Just as the world is on the brink of plunging into the Internet of Things, enabled by machine to machine communications, we need to pause and ask, in all seriousness, what exactly are those machines saying to each other. This should be an absolute condition for automated systems where lives are at stake, and part of a risk reduction programme for all else.
CIOs should start with smartphones because they increasingly mediate our interaction with the world. It is therefore increasingly important to ensure that these mobile devices communicate only that which we intend them to. Telefonica’s new tool, Tacyt, audits the code of popular apps. It found a popular flashlight programme sent SMS messages to who knows whom. Why should a flashlight programme send SMS messages? Similarly, Apple has just delisted more than 250 apps developed on an advertising SDK that passed customer data to third parties that even the developers weren’t aware of.

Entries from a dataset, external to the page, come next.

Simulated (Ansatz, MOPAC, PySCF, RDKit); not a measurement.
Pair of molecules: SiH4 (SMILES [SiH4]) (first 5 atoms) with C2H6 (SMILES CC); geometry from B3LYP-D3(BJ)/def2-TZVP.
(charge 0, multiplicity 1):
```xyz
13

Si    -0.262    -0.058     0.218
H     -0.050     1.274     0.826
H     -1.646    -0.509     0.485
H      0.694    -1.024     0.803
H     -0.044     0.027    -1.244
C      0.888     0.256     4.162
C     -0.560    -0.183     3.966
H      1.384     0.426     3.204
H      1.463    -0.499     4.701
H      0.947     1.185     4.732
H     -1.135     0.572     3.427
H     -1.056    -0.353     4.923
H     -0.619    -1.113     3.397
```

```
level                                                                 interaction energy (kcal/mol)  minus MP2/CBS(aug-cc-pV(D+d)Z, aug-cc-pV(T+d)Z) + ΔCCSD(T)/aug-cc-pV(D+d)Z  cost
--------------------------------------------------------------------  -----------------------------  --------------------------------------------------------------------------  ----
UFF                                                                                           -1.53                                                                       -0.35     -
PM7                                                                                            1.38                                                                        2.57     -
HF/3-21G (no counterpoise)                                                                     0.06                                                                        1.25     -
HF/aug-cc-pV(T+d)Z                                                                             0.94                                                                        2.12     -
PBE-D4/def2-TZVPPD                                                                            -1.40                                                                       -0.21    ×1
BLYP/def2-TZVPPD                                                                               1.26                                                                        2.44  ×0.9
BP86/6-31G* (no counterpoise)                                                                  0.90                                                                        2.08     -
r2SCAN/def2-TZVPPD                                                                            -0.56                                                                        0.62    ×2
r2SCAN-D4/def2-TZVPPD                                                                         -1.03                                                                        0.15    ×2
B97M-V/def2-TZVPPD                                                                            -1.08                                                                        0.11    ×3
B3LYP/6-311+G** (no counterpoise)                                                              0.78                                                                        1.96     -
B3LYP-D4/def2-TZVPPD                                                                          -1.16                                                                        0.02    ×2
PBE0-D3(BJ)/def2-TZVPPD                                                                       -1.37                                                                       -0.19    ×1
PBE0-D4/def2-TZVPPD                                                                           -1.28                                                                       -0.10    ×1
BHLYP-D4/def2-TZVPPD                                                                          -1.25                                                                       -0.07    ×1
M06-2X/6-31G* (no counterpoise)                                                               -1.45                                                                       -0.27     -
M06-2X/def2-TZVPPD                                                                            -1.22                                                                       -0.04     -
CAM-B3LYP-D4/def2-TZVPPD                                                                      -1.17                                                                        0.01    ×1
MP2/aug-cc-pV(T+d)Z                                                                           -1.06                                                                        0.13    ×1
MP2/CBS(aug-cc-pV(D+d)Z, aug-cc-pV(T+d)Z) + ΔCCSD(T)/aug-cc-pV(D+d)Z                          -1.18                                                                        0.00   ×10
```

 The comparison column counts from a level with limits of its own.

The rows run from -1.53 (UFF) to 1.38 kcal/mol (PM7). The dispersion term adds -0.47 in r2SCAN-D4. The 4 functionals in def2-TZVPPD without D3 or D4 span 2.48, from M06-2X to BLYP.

This is not a new problem, but three of the top four apps on Apple’s App Store are ad blockers. This is testament to the growing backlash against sharing personal data such as location, which could also compromise corporate interests. In this spirit Deutsche Telekom has just partnered with Wandera to give business customers the tools to set policies and to monitor two-way traffic on mobile devices.
Data leakage or worse is a clear and present threat to enterprises. CIOs should consider strongly starting with smartphones and moving through the rest of their organisation’s devices to ensure that they are not telling stories out of school about themselves and their environments.